The delivery count and dead-lettering would continue to work exactly the same way because the message is the same message.

If this still doesn't answer your question, I suggest moving a discussion to an email.

SeanFeldman avatar Apr 07 '22 06:04 SeanFeldman

@SeanFeldman I re-read whole conversations thread to understand the context of the issue more.

Yes, delaying an abandoned message to be visible again in the queue is not provided by any Azure SB OOB feature now, so the method @EldertGrootenboer recommended (message scheduling + deferral) could be understood as a workaround when no existing OOB feature could be used directly now, but with a shortage that it's just a once operation/deferral instead of a "do-deferral-while" operation. So under this once operation/deferral, just like you said, the delivery count and DLQ work normally if we abandon the deferred message in our consumer.
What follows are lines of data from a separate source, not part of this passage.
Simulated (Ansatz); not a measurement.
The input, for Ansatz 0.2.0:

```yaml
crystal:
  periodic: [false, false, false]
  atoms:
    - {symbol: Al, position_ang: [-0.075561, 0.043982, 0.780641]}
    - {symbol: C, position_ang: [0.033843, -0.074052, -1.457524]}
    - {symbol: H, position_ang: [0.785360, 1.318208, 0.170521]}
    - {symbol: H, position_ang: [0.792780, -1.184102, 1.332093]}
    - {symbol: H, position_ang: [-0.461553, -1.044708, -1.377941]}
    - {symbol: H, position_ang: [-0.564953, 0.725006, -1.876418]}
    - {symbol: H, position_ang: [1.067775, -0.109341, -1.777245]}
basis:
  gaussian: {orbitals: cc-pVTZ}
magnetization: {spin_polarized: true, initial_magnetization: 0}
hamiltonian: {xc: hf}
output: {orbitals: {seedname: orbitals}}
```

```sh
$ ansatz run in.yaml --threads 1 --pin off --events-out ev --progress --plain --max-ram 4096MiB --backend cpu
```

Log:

On the other hand, just like my current business logic faced to, a typical business scenario is continually deferring a message until some condition(s) meet(do-deferral-while), instead of deferring a message once only. Therefore, some guys implemented such do-deferral-while behavior by loop creating new scheduled message and new deferred message to re-enqueue, for example, my found one from Internet

In short, referring to my last post, if 4-1, no abandon and exceeding max delivery count at all and just loop creating new scheduled message and new deferred message to re-enqueue to realize the do-deferral-while logic, else if 4-2, after a once message deferral by using a scheduled message and a message deferral, abandon's message will be re-visible in the queue immediately.

Thanks for invitation, and I might join your emails discussion if I meet more problems when implement my business logic.

RichardGaoF avatar Apr 07 '22 08:04 RichardGaoF

One scenario where this request from @SeanFeldman would be useful is when you have sessions enabled and want to implement a circuit breaker on top. For example, I have multiple projects that send messages to a queue, session id is the customer id, and messages for the same customer need to be processed in order. But if there's a failure in processing one of the messages for a customer, requiring some manual intervention, a separate notification/workflow can be kicked off for manual investigation (say, a product is missing and needs to be created), and then reprocessing of the can continue. Being able to Abandon with a delay would be helpful so that specific session/customer 'pauses' processing while the issue is addressed, and the in-order requirement is not broken. It would at least make the solution to that requirement simpler I suspect.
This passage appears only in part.